Timber Sale Contracts

Agriculture and Natural Resources
Reviewed by:
Kathy Smith, Program Director, Forestry; College of Food, Agricultural, and Environmental Sciences; Ohio State University Extension

Approximately 84 percent of Ohio's forest land is owned by private, nonindustrial woodland owners. Each year many of these individuals receive significant income from their woodlands by properly marketing timber. In addition, by following management guidelines in selecting those trees to be harvested and those to leave standing, they improve the health and vigor of their forest as well as its quality for other uses. However, some woodland owners sell their timber for only a fraction of its value because they either fail to recognize its true value or they do not market it properly.

If you are thinking about selling timber or if you are approached with an offer to buy some of your timber, don't "jump too quickly." Taking time to find out what you have to sell, then choosing the appropriate method of marketing will usually result in substantially more income and satisfaction for the seller.

There are eight important steps to effectively marketing timber from private woodlands:
1. Determine the reasons for selling timber.
2. Determine and mark the specific trees to be cut.
3. Estimate the timber volume to be cut.
4. Select the proper timber sale method.
5. Advertise the timber sale.
6. Select the buyer.
7. Enter into a contract with the buyer.
8. Monitor the harvesting operation.

Steps 1 through 6 and 8 are discussed in Ohio State University Extension fact sheet F-37, Getting the Most Return From Your Timber Sale. This fact sheet focuses on Step 7, entering into a contract with the timber buyer.
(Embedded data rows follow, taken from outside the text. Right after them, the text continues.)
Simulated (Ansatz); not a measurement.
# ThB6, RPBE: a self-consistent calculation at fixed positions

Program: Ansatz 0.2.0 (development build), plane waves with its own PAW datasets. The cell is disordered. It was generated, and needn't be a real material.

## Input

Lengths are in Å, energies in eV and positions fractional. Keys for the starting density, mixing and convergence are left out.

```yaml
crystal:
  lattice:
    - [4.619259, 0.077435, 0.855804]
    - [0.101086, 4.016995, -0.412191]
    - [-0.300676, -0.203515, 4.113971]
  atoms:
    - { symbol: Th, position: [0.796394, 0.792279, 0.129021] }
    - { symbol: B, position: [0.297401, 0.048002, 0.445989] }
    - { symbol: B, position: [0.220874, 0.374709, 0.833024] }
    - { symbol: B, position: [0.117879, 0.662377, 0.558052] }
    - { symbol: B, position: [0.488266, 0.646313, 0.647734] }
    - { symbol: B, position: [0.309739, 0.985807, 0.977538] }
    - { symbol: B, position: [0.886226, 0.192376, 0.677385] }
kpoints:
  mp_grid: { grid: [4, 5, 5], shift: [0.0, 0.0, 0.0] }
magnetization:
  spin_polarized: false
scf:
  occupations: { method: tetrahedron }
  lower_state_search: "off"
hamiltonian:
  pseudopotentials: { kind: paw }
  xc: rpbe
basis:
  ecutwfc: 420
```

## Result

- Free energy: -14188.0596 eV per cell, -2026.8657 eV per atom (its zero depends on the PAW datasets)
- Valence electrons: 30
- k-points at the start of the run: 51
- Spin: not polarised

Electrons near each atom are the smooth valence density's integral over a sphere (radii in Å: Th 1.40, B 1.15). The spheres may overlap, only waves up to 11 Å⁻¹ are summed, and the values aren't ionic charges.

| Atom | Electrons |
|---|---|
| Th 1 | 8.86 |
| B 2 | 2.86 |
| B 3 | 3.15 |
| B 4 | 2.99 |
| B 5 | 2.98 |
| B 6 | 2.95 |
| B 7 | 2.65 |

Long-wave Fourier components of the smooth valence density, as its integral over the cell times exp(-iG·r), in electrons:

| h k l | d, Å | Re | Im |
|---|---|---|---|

Entering Into a Contract With the Buyer

The process of negotiating a contract provides an opportunity for the buyer and the seller to discuss how the harvesting operation will occur and to identify and obtain clarification and agreement on areas of concern. Once developed, the contracts should detail what the seller and the buyer have agreed. This will substantially reduce the possibility of misunderstandings and disagreements and provide both parties with legal protection as agreed to by the terms and agreements of the contract.

Timber sale contracts should always be written. They need not be complicated, but should detail exactly what the seller and the buyer have agreed to with respect to all activities associated with the sale of the timber. Most timber buyers will have their own contract. Many contracts are excellent for certain situations; others are totally unacceptable from the seller's standpoint. When a timber buyer offers you a contract, consider it a starting point. Examine the contract carefully to be sure it reflects your understanding of the agreement and includes all of your concerns. In some instances, the buyer's contract may need only a few additions or modifications to meet your needs. In other instances, the buyer's contract may be totally unacceptable or may need major revision.

If the buyer's contract is unacceptable or if no contract is offered, you must insist on developing a mutually acceptable written contract. Consultation with an attorney is almost always desirable as substantial amounts of money and property values are often involved in timber sales. When possible, seek out an attorney who is familiar with timber-sale transactions.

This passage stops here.